Oakland Athletics catcher Bruce Maxwell kneels during the national anthem before the start of a baseball game against the Texas Rangers Saturday, Sept. 23, 2017, in Oakland, Calif. Bruce Maxwell of the Oakland Athletics has become the first major league baseball player to kneel during the national anthem. (AP Photo/Eric Risberg)

AP

Bruce Maxwell was the first baseball player to kneel for the National Anthem. There may be others who do so, but I don’t suspect many will. Indeed, I’m pretty confident that the protests we’re seeing in the NFL today, and will see more of once basketball season begins, will not become a major thing in baseball.

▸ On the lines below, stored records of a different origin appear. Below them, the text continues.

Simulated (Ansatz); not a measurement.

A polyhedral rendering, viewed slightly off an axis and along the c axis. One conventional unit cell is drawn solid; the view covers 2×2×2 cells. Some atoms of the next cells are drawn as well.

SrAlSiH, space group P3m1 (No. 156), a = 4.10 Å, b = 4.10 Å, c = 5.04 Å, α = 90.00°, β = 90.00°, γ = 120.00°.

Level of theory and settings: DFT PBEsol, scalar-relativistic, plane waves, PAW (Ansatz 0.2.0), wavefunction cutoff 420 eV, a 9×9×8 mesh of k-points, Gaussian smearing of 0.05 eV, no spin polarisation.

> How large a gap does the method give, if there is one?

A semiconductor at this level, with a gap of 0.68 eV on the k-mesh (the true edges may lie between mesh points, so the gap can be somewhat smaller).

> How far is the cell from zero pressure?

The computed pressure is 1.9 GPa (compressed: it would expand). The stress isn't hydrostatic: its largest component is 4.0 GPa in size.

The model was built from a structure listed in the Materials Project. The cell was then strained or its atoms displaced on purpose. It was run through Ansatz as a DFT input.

Some will say it’s because baseball or baseball players are more patriotic or something, but I don’t think that’s it. Yes, baseball is a lot whiter and has a lot of conservative players who would never think to protest during the National Anthem or, for that matter, protest anything at all, but I suspect there are many who saw what Colin Kaepernick and other football players have done -- or who have listened to what Steph Curry and LeBron James have said -- and agreed with it. Yet I do not think many, if any of them will themselves protest.

Why? I think it mostly comes down to baseball’s culture of conformity.

Almost everyone in baseball comes through a hierarchy. Even the big names. Even if you are the consensus number one pick, you do your time in the minors. Once there, conformity and humility is drilled into you. This happens both affirmatively, in the form of coaches telling you to act in a certain way and passively, by virtue of all players being in similar, humbling circumstances. Bus rides, cheap hotels, etc. In that world, even if you are ten times better and ten times richer than your teammates, you fall in with the crowd because doing otherwise would be socially disruptive.

The very socialization of a baseball player is dependent upon them learning to talk, walk and carry themselves like all those who came before. No one is given special treatment. In the rare cases they are, it’s head-turning. Bryce Harper was a more or less normal minor leaguer, but since he got their earlier by bypassing his final years of high school, he was thrown at and challenged in ways no other minor league stars are. It does not take much for a guy to be singled out for punishment or mockery and even the superstars like Harper are not on solid professional ground as long as they’re still in the minors. Indeed, between a player’s education, as it were, in the minors and their pre-free agency residency in the majors, it can be a decade or more before a unique personality or a true showman is able to shine through, and by then few are willing. They’ve been conditioned by that point.

Even budding superstars can be roundly criticized for the tiniest of perceived transgressions or the most modest displays of individuality. Think about all of the “controversies” we have about the proper way to celebrate a home run or run the bases. If that’s a cause for singling out and, potentially, benching or being traded or being given a shorter leash, imagine the guts a baseball player has to have in order to do something like take a knee during the National Anthem. A guy with multiple MVP Awards would likely be in an uncomfortable spotlight over such a thing, so imagine how brave someone like Bruce Maxwell, who has barely 100 games under his belt, has to be to have done it.

CC Sabathia, a 17-year veteran, spoke out yesterday, but I suspect he won’t kneel for the National Anthem when he lines up with his teammates before the Wild Card game next week. Other ballplayers will likely wade into the fray in the coming days. But I suspect baseball’s very nature -- it’s very culture -- will keep ballplayers from following in the footsteps of the many NFL players who took a knee today.